Welcome to our weekly roundup of the best articles from the blogs of academic publishers! As always, if you particularly enjoy something or think that we missed an important post, please let us know in the comments. (And look back at our University Press Roundup Manifesto to see why we do this post every Friday.)
Recently, Cornell University Press sat down with William J. Kennedy to discuss his new book Petrarchism at Work: Contextual Economies in the Age of Shakespere. Part One of this interview discusses how the development of print technology changed the canons of Shakespeare and Pierre de Ronsard by allowing them to publish multiple revised editions of their works. As a mercantile economy based on increased production became more prevalent, writing became monetized and writers and playwrights were able profit from their works, such as Shakespeare who, according to the author, was able to buy his way into the Gentlemen class as discussed in Part Two.

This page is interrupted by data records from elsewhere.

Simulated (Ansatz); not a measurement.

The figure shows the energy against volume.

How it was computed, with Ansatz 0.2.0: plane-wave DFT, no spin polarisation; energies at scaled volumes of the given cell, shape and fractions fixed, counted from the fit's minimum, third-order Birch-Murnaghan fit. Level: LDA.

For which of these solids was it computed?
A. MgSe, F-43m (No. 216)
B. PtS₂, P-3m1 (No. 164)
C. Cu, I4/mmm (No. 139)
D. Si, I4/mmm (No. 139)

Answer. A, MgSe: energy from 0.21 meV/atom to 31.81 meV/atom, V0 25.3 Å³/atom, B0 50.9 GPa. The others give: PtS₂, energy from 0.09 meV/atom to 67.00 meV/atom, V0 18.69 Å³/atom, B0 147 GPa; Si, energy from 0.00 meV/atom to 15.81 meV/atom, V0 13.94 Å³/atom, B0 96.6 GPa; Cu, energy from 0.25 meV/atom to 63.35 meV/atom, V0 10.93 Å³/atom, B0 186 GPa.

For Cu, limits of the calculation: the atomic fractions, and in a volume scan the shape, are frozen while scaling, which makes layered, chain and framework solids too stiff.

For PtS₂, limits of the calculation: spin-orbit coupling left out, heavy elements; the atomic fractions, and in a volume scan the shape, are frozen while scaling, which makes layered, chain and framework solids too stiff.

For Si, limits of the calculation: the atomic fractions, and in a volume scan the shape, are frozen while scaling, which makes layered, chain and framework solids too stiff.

At Johns Hopkins University Press’ blog, Bernard Golden, PhD discusses ways to cultivate healthy anger, anger that is rooted in compassion for oneself and others. In his new book Overcoming Destructive Anger, Golden differentiates between healthy anger, which is constructive, and destructive anger, which is what one exhibits when they don’t feel a sense of self-compassion. Ultimately, by being more self-aware of one’s anger, we can “harness our energy and live a more fulfilling life.”
North Philly Notes, Temple University Press’ blog, features a post by Phillip Evanson, co-author of Living in the Crossfire, about current political unrest in Brazil. Evanson argues that a “neo-liberal program in 2016 seems suddenly antiquated, having fallen out of favor even perhaps at the International Monetary Fund which had presided over its creation.” He writes that Christine Legarde, IMF General Director since 2010, noted the great boom in commodities of the first decade of the 21st century, having come to an end, would not return soon, perhaps never, and that today’s IMF economists now admit that the benefits of neo-liberalism may have been oversold.
This week, NYU Press’ On the Square blog shares a post by Jill A. McCorkel about the presence of the Management & Correction Corporation (MCC) on Orange is the New Black. On the show, this private corporation receives a contract from the government to take over the day-to-day operations of Litchfield prison, presenting a fictionalized story of a very real situation in America today. “When state governments,” McCorkel writes, “contract with private corporations to run their prisons, they typically stipulate that the provider will deliver a savings of at least ten percent less than what it costs the state to run a similar facility. For their part, private corporations require that the state maintain a “lockup quota” to ensure that the number of prisoners never dips below 80 to 100 percent of the facility’s capacity.” However, this system ultimately doesn’t save states that much more money, such as is the case with CCA, or Corrections Corporation of America, whose stock lost 93% of its value in 2000. McCorkel, who wrote Breaking Women: Gender, Race, and the New Politics of Imprisonment, wonders if the for-profit prison presence on Orange is the New Black will reflect the trajectory of for-profit prisons in real life.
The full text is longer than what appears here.